In the platform economy, retail platforms generate demand via traffic investment, often transferring financial pressure to capital-constrained manufacturers. This study aims to jointly examine the capital-constrained manufacturer's financing strategy selection (debt vs. hybrid debt-equity) and the retail platform's endogenous traffic investment decisions.
We develop a two-echelon supply chain model consisting of a capital-constrained manufacturer as the leader and his follower, a capital-rich retail platform, comparing pure credit financing from a bank or retail platform (bank credit financing and RCF) and hybrid debt-equity financing (HF-BE and HF-RE). We examine the platform-led setting and assess robustness with a nonlinear demand function.
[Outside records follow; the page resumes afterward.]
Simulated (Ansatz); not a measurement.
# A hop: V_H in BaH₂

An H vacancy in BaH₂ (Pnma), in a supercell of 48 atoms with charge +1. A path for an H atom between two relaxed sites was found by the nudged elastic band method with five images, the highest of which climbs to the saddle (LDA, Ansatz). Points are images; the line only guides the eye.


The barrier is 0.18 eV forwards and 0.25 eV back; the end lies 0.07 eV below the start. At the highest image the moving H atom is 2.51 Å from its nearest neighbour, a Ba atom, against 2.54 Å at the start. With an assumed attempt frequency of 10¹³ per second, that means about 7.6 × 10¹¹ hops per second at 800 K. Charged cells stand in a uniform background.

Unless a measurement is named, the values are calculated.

The manufacturer's preference for platform financing is non-monotonic; he may revert to the bank's participation even when the rate is excessively high. Without financing participation, the platform wishes the manufacturer to introduce equity financing; with participation, it depends on the ratio because its profit follows an inverted U-shape with equity like the manufacturer. Equity financing induces a counterintuitive market expansion dominated by the low-price effect. Products with heterogeneity in terms of cost and traffic dependency have different applicable strategies for traffic investment and financing.
This study integrates financing strategies with endogenous demand creation (traffic investment) into a unified game framework. It reveals how equity dilution interacts with traffic investment to reshape financing preference, pricing and market scale, offering new insights into financing beyond interest-rate comparison.